Last Thursday, Russia's Prime Minister, Vladimir Putin, announced that Russia will ban all grain exports for the rest of 2010. The announcement came after wildfires swept across the country and destroyed a large amount of the country's crop. The crop was extremely susceptible to fire since Russia is experiencing a severe drought this summer.

Following this announcement last Thursday wheat prices surged 12 percent in Europe and wheat futures reached a two-year high to trade at $8.41 a bushel.

The question remains as to whether or not wheat prices will continue to rise. Many believe they will. Richard Feltes, of brokerage MF Global, commented on rising wheat prices saying, "Bottom line - no sign of a top as yet".

Take a look at the chart below which shows the price of wheat over the last 2 years. Clearly, the effect of the fires on the price of wheat has been dramatic.

So where will the world's replacement supply of wheat come from?

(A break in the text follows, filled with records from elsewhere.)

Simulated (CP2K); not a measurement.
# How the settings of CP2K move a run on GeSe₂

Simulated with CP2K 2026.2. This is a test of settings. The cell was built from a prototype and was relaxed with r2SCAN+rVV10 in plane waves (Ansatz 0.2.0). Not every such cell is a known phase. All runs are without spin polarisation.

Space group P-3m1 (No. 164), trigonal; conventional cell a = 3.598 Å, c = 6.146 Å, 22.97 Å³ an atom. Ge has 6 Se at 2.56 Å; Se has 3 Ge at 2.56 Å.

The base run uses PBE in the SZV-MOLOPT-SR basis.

The U.S. is the largest exporter and the fourth-largest grower of wheat. The Department of Agriculture estimates the U.S. will produce 2.2 billion bushels of wheat in the 12 months from June 1.

Dennis Gartman, an economist for the Gartman Letter said,

You have a situation unlike anything that I've seen in the 35 years I've been trading in the grain markets…This is going to be one of the great years for American agriculture probably in history.

There are a few companies that will be negatively affected by the probable high prices for wheat - and they have already seen their stock prices decline. One reason is that investors remain nervous that some of the largest food companies could struggle to pass higher wheat costs onto consumers. Shares of General Mills Inc. (NYSE: GIS) fell 2.7 percent last week.

So how can you make money off these recent developments?

For starters, wheat producers need to purchase seed and fertilizer to replace the 'lost' crop - so these fertilizer and seed stocks will likely benefit from recent news. That said some crops, such as corn, require more fertilizer than wheat. If growers replace corn with wheat, greater demand for fertilizer may not pan out.

But like I said earlier, the ban is currently in effect until the end of this year - and may extend into 2011. This means there will most likely be a larger planting season for winter wheat and next year's spring wheat.

Companies like Archer Daniels Midland Co. (NYSE: ADM) and Deere & Co. (NYSE: DE), both of which have exposure to the agriculture sector, will likely benefit from the wheat ban.

But these are large-caps, so while interesting potential investments they are beyond the purview of this letter. Let's take a look at a small-cap agriculture company, with a marker cap under $2 billion.

Terra Nitrogen Company (NYSE: TNH) sells nitrogen fertilizer to crop producers. If US wheat producers crank up production over the next year, the demand for fertilizer products from companies like Terra Nitrogen will most likely increase.

This Iowa based company has a market cap of $1.77 billion and saw its stock price jump 14.3 percent last week. The timing (for lack of a better word) of the fires couldn't have been better.

Terra Nitrogen also reported results from the second quarter of fiscal 2010 last week, and reported that net earnings had increased to $66.7 million, up 9.7 percent from the same quarter of last year. Terra Nitrogen Company also saw its top-line revenue grow 16.9 percent from the second quarter in fiscal 2009.

The company had a gross margin of 42 percent last quarter and offers a $9.44 dividend. That's a healthy 10 percent yield with the stock at current levels.

Take a look at the company's stock performance over the last two years and you'll see that investors who got in around $65 - $70 this summer just got the ride of their lives.

Although the company's stock price has recently skyrocketed, I still like this stock for the rest of 2010. From a technical perspective, both the 50-day and 200-day moving average are turning up, and if the stock breaks through $100 that level could once again become solid support.

The added potential demand from the Russian wheat ban, and the solid quarter both should help to support the stock's recent breakout- at least in the near term. Plus, the company's dividend is huge, so value investors may hold the stock, even if the price dips.

However, this stock has recently surged so be careful if you start to establish a position. Wheat prices are extremely volatile right now, and many investors (and traders for that matter) are trying to cash in. Always use stop losses, and only invest after doing your own research.